Upon testing our game, we realised that the disadvantages were too monotonous so we decided to keep some more variety.

Also, since ours was a college project under severe time constraints, we just printed out cards to be used as collectibles. You can even make your own 3D collectibles using moulding clay, foam-board, and so on..

Step 4: Game Layout

Making the layout of the board game is trickier than it sounds. The first thing to note is that each time you make a layout, you need to test it with a group of people to see if they can navigate through the game, understand what it's about and know what is to be done. Here are a few inspirations we went through.

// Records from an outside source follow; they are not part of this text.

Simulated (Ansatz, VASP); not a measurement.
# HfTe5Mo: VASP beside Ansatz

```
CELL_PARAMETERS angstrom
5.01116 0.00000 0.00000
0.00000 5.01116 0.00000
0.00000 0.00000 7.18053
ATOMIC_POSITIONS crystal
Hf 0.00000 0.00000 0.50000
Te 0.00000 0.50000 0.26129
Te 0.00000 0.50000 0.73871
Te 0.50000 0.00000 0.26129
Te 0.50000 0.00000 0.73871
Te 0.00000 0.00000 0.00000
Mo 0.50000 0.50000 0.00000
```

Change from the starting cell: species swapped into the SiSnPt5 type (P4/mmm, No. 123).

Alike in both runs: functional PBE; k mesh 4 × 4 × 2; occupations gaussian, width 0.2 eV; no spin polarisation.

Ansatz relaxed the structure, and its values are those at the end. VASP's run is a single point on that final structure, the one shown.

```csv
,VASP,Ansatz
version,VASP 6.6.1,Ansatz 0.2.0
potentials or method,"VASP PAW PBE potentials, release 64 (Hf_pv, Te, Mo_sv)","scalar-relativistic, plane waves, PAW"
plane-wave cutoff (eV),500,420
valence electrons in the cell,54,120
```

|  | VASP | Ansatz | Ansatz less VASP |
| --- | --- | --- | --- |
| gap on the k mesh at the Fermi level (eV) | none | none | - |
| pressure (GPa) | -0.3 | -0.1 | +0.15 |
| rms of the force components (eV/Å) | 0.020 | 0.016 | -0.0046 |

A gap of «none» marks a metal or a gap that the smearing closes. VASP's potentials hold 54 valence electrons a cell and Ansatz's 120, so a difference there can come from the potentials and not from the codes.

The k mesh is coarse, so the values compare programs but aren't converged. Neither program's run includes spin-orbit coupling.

  1. Size : Have a clear image as to how big your board has to be. Ideally, in every square/step, at least 2-3 pegs should be placed comfortably without blocking the number on the step. Our game is A2 size - 420 x 594 mm or 16.5 x 23.4 in.
  2. Map : Sketch out how the area is supposed to look - what elements fit where on the board. Since we had forests, water bodies, animal attacks and natural disasters, we had to keep those elements at logical places.
  3. Pathway : To navigate through the board, or the map, you need paths/steps/squares where the players would keep their pegs.
  4. Instructions : Have a basic set of instructions ready, either on a piece of paper, or on the pathway instructing the players on what is to be done.Here's a picture of the numbering we tried to figure out for at least 4 times before we could get it to make sense.

Please note: When you're making an area, like an island, or a valley, city, etc., always map out all your elements before deciding the pathway.

Test your layout and game mechanics over and over again to ensure that it makes as much sense as possible to both the game-maker, i.e, you, and the game-player. Each iteration will bring about a few changes that you'd need to incorporate in order to make your board game as interesting as possible.

Step 5: Additional Mini Games

You may also choose to add mini games to your board game. These run parallel to the original game play and the result of these mini games affect the original game by some means.

In our game of the Cursed Island, we had something called "Challenges" were if the player were to land (by rolling the dice) on a challenge tile, they would pick a player to play the given mini-game with.

We had 4 simple mini games :

  1. Rock Paper Scissors
  2. Maze
  3. Decode
  4. Break the Word

The winner of the challenge would get to choose whether they can take a Reward card, or make the loser pick up a Penalty card.

I've attached a sample (ready to be printed), of the mini-games we used.

Step 6: Graphics and Visual Design

The next important part after you develop the strategies and functions of the game, is the visual design of each part.

The story you had jotted down in the second step will be of utmost help when deciding what your overall game should look like. The challenge is to keep it all similar, so that anyone who sees or interacts with the game will know that all the elements are part of the same game.

The visual design could be incorporated in:

  • the board game graphics - the pathways, the text on the path, the icons on the game to lead the player and to support the game elements (in our case, the island, water bodies, forests, animals, unfortunate events, etc.)
  • the additional cards - anything apart from the board game that is aiding your game mechanics, like Reward cards and Penalty cards, could have icons and could be colour coded for easy identification.
  • the rule book - documenting all the game mechanics so that a user can easily navigate through the game

Here too, it is important to test your entire set up to know if players understand the graphics easily, if it conveys the write meanings, if they are legible, etc.

I've attached some samples that we'd used for our game. We designed these on Adobe Illustrator. Also attached are samples we'd made initially - the hexagon things. Note how the cards and the board game on the hexagon designs match.

Step 7: Packaging

The last step, once all the elements of the game are done, is packaging.

The packaging involves:

  • Over all look - form, material, etc.

Here again, go back to your story and ensure that the material you use goes with the visual design of the board game.

  • Graphics -

On the packaging of the board game, you'd need to write a short description of what the game is all about and what its contents are, genre, how many players can play and so on..

Due to time constraints, we merely wrapped our box of foam board with rexine (fake leather) and painted "The Cursed Island" on it. Given time, we'd have rather given it a rusted, musty old look with paper mache and lots of acrylic paint to make it look like its been retrieved from the forest.

Have a great time making your own board game!